Class In Session
July 30, 2008
In this issue, interviewer Steve Player speaks to legendary costing professor Dr. Charles Horngren of Stanford University, whose market-leading textbook, Cost Accounting: A Managerial Emphasis (first issued in 1962 and now in its 13th edition from Prentice Hall), has been used to train more CFOs and other finance executives than any other. In this rapidly changing world, Dr. Horngren provides sage advice on what remains timeless and important in finance's quest to add value.
Player: Dr. Horngren, let's start with some quick background on your career ...
Horngren: My teaching began in 1948 while I worked on my undergraduate degree in accounting at Marquette University in Milwaukee. I was enrolled in the College of Business Administration. During my junior year, I began tutoring World War II disabled vets who were homebound and needed help. I also was tutoring basketball players. This was when I learned that teaching was the route I wanted to go.
Upon graduating, I went to work for Peat Marwick & Mitchell in my hometown of Milwaukee. After reconciling bank accounts for 12 hours one day, I looked at the want ads and saw a position for an accounting instructor. I decided to go for it, so I wrote a response. Three days later, I got a call and was hired for $50 more a month than I was making. I instructed for eight months and then went to Harvard to get my MBA. The summer after going to Harvard, I came back and taught in Milwaukee.
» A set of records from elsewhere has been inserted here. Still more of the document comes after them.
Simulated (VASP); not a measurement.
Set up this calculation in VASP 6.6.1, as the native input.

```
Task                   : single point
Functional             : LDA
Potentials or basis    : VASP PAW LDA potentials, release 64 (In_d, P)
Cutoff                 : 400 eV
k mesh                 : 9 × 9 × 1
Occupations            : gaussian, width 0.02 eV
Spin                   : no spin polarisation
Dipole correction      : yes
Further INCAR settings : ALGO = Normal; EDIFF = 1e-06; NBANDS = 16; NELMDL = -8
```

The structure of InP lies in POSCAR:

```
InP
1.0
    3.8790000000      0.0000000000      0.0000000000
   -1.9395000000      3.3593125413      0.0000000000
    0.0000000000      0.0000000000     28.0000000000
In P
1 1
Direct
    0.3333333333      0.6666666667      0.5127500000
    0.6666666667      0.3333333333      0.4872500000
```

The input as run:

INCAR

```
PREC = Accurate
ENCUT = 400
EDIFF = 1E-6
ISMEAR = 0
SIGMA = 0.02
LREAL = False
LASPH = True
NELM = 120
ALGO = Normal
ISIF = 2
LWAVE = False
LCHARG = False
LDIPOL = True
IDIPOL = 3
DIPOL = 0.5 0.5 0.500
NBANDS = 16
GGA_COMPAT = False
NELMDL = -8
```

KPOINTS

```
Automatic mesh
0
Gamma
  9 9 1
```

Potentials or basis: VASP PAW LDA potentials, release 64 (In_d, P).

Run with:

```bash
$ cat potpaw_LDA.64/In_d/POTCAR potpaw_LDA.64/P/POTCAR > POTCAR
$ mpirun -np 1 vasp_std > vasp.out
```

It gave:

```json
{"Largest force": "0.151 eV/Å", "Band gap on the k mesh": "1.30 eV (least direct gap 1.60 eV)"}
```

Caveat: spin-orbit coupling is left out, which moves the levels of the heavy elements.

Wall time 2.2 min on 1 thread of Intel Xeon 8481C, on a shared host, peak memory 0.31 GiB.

I was eventually hired by the University of Chicago as an instructor under the condition that I'd work on my doctorate at the same time. In those days, this was the requirement for a Ph.D. I did that, spending three years in Chicago. I then went back to teach at Marquette and back to Chicago to teach for seven more years (10 in total) before going to Stanford.
Player: What inspired you to go from Chicago to Stanford?
Horngren: I loved Chicago -- not specifically the city, but the university -- and my colleagues there. It was a stimulating place. But when Stanford offered me the job (1965--66), they first offered me a visiting professorship for a year. I thought, "What do I have to lose?" They had a new dean and were recruiting some very capable people. Initially, my wife was not that keen on Palo Alto, as she had lots of family in Chicago.
In February, the dean made me the offer to join Stanford on a full-time basis. The weather and the environment did have some influence, and the dean at the time, Ernie Arbuckle, was very persuasive. My wife quickly learned to love this area. We have been married 55 years.
I told my Chicago colleagues that if they could airlift the University of Chicago and transplant it to Santa Barbara or somewhere like that, I'd still be at Chicago.